V. Prof. Dr. Richard Peters
Peters Research Ltd
Proceedings of the European Lift Congress Heilbronn 2016 (Technical Academy of Heilbronn eV) (2016) This web version © Peters Research Ltd 2017.
This paper highlights some of the discrepancies between traffic calculations and real world measurements. Unless everyone is clear what is being assumed in traffic calculations, and what the reality is, discrepancies can have major consequences resulting in excessive waiting times and queues. The topics considered are population, passenger demand, lift capacity, performance time, dwell times and destination control systems.
This paper reflects many years of supporting clients who are confused and frustrated that the performance of their lifts do not reflect the promises of the traffic calculations (round trip time and simulation) originally provided. It highlights some of the recurring themes in comparing traffic calculations with real world measurements and observation.
The examples are anonymised and from a range of suppliers. No criticism of any specific company is intended. However, as an industry we need to be more open and transparent in our traffic calculations to retain the trust of our customers.

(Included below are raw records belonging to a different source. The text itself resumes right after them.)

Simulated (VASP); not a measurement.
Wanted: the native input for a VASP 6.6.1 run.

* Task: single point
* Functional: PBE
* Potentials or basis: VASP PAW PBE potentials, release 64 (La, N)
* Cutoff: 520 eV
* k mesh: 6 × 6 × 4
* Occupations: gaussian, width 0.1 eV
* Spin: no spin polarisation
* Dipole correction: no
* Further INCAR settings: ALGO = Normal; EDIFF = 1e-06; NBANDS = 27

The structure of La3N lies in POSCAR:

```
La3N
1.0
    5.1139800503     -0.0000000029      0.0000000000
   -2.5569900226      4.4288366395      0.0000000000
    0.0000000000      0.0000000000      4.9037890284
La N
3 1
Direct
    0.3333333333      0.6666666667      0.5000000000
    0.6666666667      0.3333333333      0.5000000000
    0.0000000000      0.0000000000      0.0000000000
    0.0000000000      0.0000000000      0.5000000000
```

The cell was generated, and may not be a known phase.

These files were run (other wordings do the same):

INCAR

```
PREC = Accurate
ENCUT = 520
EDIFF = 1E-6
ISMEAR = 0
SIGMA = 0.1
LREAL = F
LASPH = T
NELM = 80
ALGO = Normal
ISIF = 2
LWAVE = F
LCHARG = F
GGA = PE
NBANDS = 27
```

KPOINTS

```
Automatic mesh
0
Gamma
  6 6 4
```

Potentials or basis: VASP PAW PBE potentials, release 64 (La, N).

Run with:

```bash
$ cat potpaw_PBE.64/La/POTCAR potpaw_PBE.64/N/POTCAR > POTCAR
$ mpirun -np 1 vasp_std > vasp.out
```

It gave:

Traffic design calculations have to make assumptions about the building population and peak passenger demand. Every building population is unique and changes over the building lifetime. There is no “correct” passenger demand criteria that can be applied to all office buildings or all residential buildings, etc. but there are reasonable assumptions about worst case demand that can be made to reduce the risk of a poor lift service .
Figure 1 shows a range of passenger demands measured by manual survey in major office buildings (with a population of over 1000 people) . As most designers assume a passenger demand towards the higher end of actual measurements, the risk of under-lifting a building is mitigated; in most instances the passenger demand will be less than the design assumption.
In many instances using a worst case estimate for passenger demand hides other over-optimistic traffic calculation assumptions, as discussed in later sections. This means that some “under-lifted” buildings work. However, there is a risk that over the building lifetime the worst case demand is realised, at which point other optimistic assumptions are exposed.
Figure 1 Passenger demand range for major office buildings based on surveys of occupied buildings
With a traffic survey and performance measurements is possible to demonstrate consistency between simulation and reality .
It is common for lift traffic calculations to assume that cars load based on an estimate of passenger mass. So, for a 1600 kg lift, assuming 75 kg per person, the maximum loading is 21 persons. Is this realistic?
Peak car occupancy before passenger refusals can be measured during in-car traffic surveys. The observer is counting passengers in and out of the car at each floor. He or she can record when a passenger is waiting outside the lift, but decides not to load because the car is too full – a refusal. Results are presented as shown in Figure 2
Figure 2 Measuring peak car occupancy
Consider how a passenger decides whether or not to load a car. In reality, he or she looks for space rather than carrying out a mass based load assessment.
The maximum platform area of a lift car is defined in EN 81-1/2 [4,5]. However, in actual installations, the platform area is often less than allowed by BS EN 81-1/2.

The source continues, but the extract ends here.